It sounds simple and, for the most part, it is. But for Nikolishin, whose natural instinct is to focus on defense and passing to his wingers -- the traditional way Russian centers are trained to play -- the duty has been stressful. Nikolishin, who set a career high with 14 goals for Hartford in his first full season (1995-96), spent the bulk of his summer training on mental and physical exercises aimed at curbing his tendency to seek out a teammate when approaching the net.
After years of chiding from coaches -- including a long-running bet with assistant coach Tim Hunter based on Nikolishin's shots-on-goal total -- Nikolishin said he is steadfast in his determination to look for his shot more frequently this season and test goalies more regularly. So far, so good. Nikolishin has taken 16 shots on goal through the first eight games of the season and has two goals in the last three games; last season he scored in only one of his first 12 games.
"That's what I worked on all summer long," Nikolishin said. "I tell myself I've got to shoot more and work on my shot. I just concentrate on doing more stuff with my shooting, trying to change my mind from passing to shooting. Some drills, but more mental stuff.
"If I have a 50-50 opportunity to shoot or pass the puck, I'm definitely going to shoot right now. Years ago, I would pass it most of the time, but now I try to put more shots on the net. It's more dangerous and you can always get a rebound."
Thus far, Nikolishin, 28, has been a man of his word. A few weeks ago he appeared to make a breakthrough, as twice he held the puck on a two-on-one, firing at New York Rangers rookie goalie Dan Blackburn both times. The seeds of change began last season, when Nikolishin produced 145 shots on goal in 81 games (and 13 goals), up from a mere 98 shots in 1999-2000. While he lacks the potent scoring ability of Jaromir Jagr and Peter Bondra, Nikolishin is learning to think more like a scoring threat, an important step in his evolution.

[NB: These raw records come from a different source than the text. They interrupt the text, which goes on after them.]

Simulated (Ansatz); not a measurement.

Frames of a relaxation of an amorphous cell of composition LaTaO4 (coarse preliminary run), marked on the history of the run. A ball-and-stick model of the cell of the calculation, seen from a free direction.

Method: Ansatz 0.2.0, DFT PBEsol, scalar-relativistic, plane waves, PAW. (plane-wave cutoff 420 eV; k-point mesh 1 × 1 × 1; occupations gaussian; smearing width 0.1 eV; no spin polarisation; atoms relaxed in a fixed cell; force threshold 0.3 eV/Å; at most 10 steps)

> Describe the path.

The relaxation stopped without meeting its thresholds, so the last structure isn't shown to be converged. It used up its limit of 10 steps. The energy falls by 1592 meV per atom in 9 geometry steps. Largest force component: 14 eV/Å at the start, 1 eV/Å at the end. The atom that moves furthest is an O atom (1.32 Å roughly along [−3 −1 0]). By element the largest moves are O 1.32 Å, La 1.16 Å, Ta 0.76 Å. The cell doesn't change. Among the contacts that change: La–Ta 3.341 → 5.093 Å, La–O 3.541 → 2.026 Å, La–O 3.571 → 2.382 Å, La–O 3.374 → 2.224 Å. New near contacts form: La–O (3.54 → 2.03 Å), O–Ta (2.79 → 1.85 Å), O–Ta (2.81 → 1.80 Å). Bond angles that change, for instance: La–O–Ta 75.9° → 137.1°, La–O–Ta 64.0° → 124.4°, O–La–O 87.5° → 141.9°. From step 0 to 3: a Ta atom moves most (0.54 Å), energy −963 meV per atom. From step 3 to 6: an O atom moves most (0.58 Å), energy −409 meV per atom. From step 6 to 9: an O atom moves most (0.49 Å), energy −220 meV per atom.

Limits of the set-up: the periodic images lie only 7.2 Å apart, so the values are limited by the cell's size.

"Oh, yeah, I think I can score more goals," Nikolishin said. "Peter always tells me to shoot, and if you shoot you will score. Look at guys like Peter and Jags, they average like three or four shots a game. That's the point; if you're going to shoot more you're going to score more."
The July acquisition of Jagr, winner of the last four scoring titles, gives each of the Capitals' two offense-minded lines a top weapon (Jagr and Bondra have scored more goals than any NHL players since the start of the 1993-94 season). Nikolishin has spent most of the last two seasons centering Bondra but has clicked lately with Trevor Linden and Dainius Zubrus, and is tied for the team lead with a plus-4 defensive rating.
Teams can no longer focus their defensive energies primarily on that line, with Adam Oates and Jagr teaming on another line. Thus, the opportunities for Nikolishin to create offense should be greater than ever. However, as is true of any center in Coach Ron Wilson's system, the priority is to aid the defensemen in the offensive zone while the wingers attack the corners and the net.
"We've asked him to shoot the puck more, but he also has defensive responsibilities," Wilson said. "With the way we play, it's important he moves the puck and gets it up the ice with speed, so we can play up-tempo. And he will continue to utilize one of his strengths, which is to play defensively. What his numbers are is totally up to Niko and him moving the puck around."
Nikolishin posted 38 points last season, his highest total in five seasons
with Washington and the most since 1995-96, his first full NHL season.
The Capitals acquired Nikolishin for defenseman Curtis Leschyshyn in November
1996 and he finally notched a double-digit season goal total with the team
in 1999-2000. While management realizes Nikolishin's worth is primarily
in his upper-body strength and ability to check the many huge centers in
the Eastern Conference, squeezing a bit more offense out of him would be
a pleasant bonus. Nikolishin knows it could happen. One shot at a time.